Glenn and I arrived early at the movie theatre in Boston so we decided to head for the red-light district known as the Combat Zone nearby to see if we could catch a glimpse of the go-go dancers. But while we were ogling the posters in one of the porn houses, three thugs from South Boston sidled up to us and asked where we were from. They seemed friendly enough, but as we moved down the street away from the crowds, they strong-armed us and asked for money. When I told them we didn’t have any, the scariest of the three pressed his body against mine and said, “What’s in your pockets, Weymouth?”

Luckily I had purchased a pair of trick dice at a joke store down the street. When I pulled the dice out, our assailants were so transfixed by them that Glenn and I were able to slip away down a back alley.

As we ran away, Glenn suddenly flashed a switchblade out of his pocket and said, “I should have used this on them.”

“What’s that?” I asked, appalled.

“It’s the knife my grandmother gave me for protection before I left home.”

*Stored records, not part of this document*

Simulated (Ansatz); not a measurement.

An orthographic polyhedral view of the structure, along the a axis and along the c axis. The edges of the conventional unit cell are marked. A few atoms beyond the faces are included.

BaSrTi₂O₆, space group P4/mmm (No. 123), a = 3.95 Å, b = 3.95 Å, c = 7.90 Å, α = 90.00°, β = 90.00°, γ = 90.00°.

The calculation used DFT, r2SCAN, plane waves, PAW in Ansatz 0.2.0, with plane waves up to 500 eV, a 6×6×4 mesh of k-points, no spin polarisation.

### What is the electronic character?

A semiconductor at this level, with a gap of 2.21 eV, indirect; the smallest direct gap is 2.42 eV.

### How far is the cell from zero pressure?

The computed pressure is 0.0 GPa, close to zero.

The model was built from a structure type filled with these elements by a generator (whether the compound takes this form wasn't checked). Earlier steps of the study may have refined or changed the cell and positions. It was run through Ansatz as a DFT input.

“Are you nuts? Those guys would’ve killed us.”

* * *

This wasn’t the exactly the Boston I’d expected to find when our family moved to the area a few years earlier. The image my father painted for my brothers and me was that of a refined “city on the hill,” the epitome of culture and higher learning that also coincidentally had some of the best sports teams in the country. What intrigued Dad most about Boston, however, was its vibrant Irish culture. For a man who had the intense pride–and nagging inferiority complex–of many second-generation Irish-Americans, Boston was a place he could call home. Unlike his native New Haven, which had a broad mix of ethnic groups, Boston had a disproportionally large Irish-American population and a long tradition of charismatic politicians with names like Fitzgerald, Curley, and Kennedy. We had moved to Boston from Hamden, a small suburb of New Haven, because Dad had been offered a good executive job in the post office. Nothing short of returning to the old sod in County Claire could have made him happier.

My mom had a good feeling about the Boston area as well, but for a different reason. Her father, who was of Scottish descent, had grown up in Thomaston, Maine, and we had ancestors who had emigrated to Massachusetts from Cheshire, England, in the 1630s. Mom was intrigued with the idea of deepening her Yankee roots in the Land of the Bean and the Cod. In fact, she was so obsessed that during our first year in South Weymouth, we visited Plymouth Rock and the Mayflower no fewer than twenty-five times. What fascinated her about the Puritans was not their charming fashion sense or their love affair with the turkey, but their strong tradition of moral rectitude. Mom felt like a Pilgrim at heart. That’s why she became a second-grade teacher: so she to get students young and fill their heads with her Puritanical views of right and wrong before the dark forces of mass culture and raging hormones put them on the road to perdition.

As for me, I wasn’t so sure. I loved Hamden and I didn’t want to leave. It was my little corner of paradise. Behind our house there was a sprawling, mostly empty cemetery that my friends and I transformed into our private playground. In one section we built a regulation baseball diamond complete with white-line base paths and a makeshift outfield fence. In another section, marked by rolling hills and newly planted spruce trees, we played war games in Army-Navy store camouflage uniforms.

The day we left for Boston I was so upset I jumped out of the car, ran around the house screaming, and wrapped my arms around a tree in the front yard, swearing never to move. Eventually my mother talked me back into the car. But I was bereft for days.

Massachusetts seemed like a foreign country to me. Everybody spoke in a funny accent and used the word “wicked” to describe everything from food to music to pretty girls. And the pizza tasted like glop compared to New Haven’s divine Neapolitan-style pizza.

The main thing I couldn’t understand was why everybody deified Ted Williams and the hapless Red Sox so much. To my eye, Williams was a mean-spirited prima donna more interested in fine-tuning his batting average than winning games. He was a far cry from my hero, Jackie Robinson, who just two years earlier had led my team, the Brooklyn Dodgers, to its first World Series win.

It wasn’t until I was in high school and got a chance to explore the city beyond the confines of Fenway Park and the Combat Zone that I began to understand why Oliver Wendell Holmes had dubbed Boston “the hub of the universe.” My guide was my 10th grade English teacher, Miss Toomey, who, for reasons that escaped me, had made it her life mission to turn me into a writer.